I should have known: not only can’t you buy love with food, you can’t show love with food either.

This weekend my daughter celebrated her 8th birthday with a sleepover and yesterday morning, hoping to earn the greatest-mother-ever award, I made banana chocolate chip pancakes for my daughter and her 3 BFFs – all 4 of them suffering from the 8-year-old equivalent of a post-party hangover, having stayed up late into Saturday night, giggling and eating candy.

Now, I’m not normally inclined to let my daughter eat candy when she’s supposed to be counting sheep, but as I said, I was on a mission for an important award.  Best-mother-ever doesn’t come easily. Plus, 2 of the girls had come prepared with candy bags, and who was I, I quickly decided, to disrupt the fun.  Anyway, back to breakfast.

Breakfast began OK, but only if you count the beginning of breakfast as the time they came running into the kitchen, washed their hands, saw the pancakes and got excited.  After that, things got a little sticky.

For starters, the little bowls my husband had given the girls for syrup-dipping (the syrup-delivery system they had all requested) weren’t up to par — too boring.  Greatest-mother-ever however had a solution: pull out the fancy crystal bowls.  Success, and smiles all around.  I’m happy. They’re happy.  All is good.

Time for the pancakes.  I’m happy.  They’re…not so happy and all is not so good.

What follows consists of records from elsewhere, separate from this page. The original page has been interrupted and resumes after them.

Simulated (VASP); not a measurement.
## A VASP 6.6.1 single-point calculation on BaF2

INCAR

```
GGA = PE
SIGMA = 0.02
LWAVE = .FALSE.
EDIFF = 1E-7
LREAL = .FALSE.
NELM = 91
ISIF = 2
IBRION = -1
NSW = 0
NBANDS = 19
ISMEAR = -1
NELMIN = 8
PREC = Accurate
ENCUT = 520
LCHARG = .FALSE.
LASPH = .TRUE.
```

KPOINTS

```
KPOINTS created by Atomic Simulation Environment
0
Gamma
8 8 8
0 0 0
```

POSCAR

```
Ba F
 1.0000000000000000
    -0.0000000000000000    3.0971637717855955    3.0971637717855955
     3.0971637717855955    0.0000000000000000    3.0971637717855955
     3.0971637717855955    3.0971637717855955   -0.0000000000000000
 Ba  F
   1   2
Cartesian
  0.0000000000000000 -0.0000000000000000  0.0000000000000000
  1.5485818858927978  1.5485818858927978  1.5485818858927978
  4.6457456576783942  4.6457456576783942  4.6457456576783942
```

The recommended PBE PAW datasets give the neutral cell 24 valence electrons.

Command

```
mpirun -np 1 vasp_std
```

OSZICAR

One child took a bite and declared the pancakes “weird.”  Another child took a bite and said she didn’t like bananas. The third child turned every pancake over and over, looking for evidence of its “eatability.”   My daughter, thank goodness, tucked in with gusto.

Now, I’m a pretty good cook and I have to admit, these pancakes weren’t the best I’ve ever made — remember, I too was operating on very little sleep — but they were pretty darn good.  But, I realize not every dish will be a hit with every diner.  What’s more, I had had an inkling this might happen when I considered running the menu by the girls, but then I had thought: who doesn’t like bananas and chocolate chips?

I could see my award slipping from sight.  I frantically began offering alternatives.  Me: How about toast with peanut butter? Them: Yuck. This peanut butter tastes bad. Me: How about some jelly to sweeten it up? Them: Ew, apricot preserves.  Me: Cereal?  Them: Too plain.  Me: Peaches? Them: Disgusting.  Me: Cantaloupe? Them: No.  Me?  One shriveled ego crumpled on the floor.

So maybe I wasn’t the best-mother-ever, but I had tried and I figured that had to count for something. Right? That’s why, when the meal was finally over, I suggested the girls say “thank you,” to which one of the girls replied, perhaps with a tad more honesty than was warranted,  “Thanks for the breakfast which I didn’t eat.”

Enough said.  You can’t show love with food. In fact, trying to do so tripped me up in a couple of predictable ways:  I allowed too many sweets, prepared unhealthy food, offered way too many alternatives.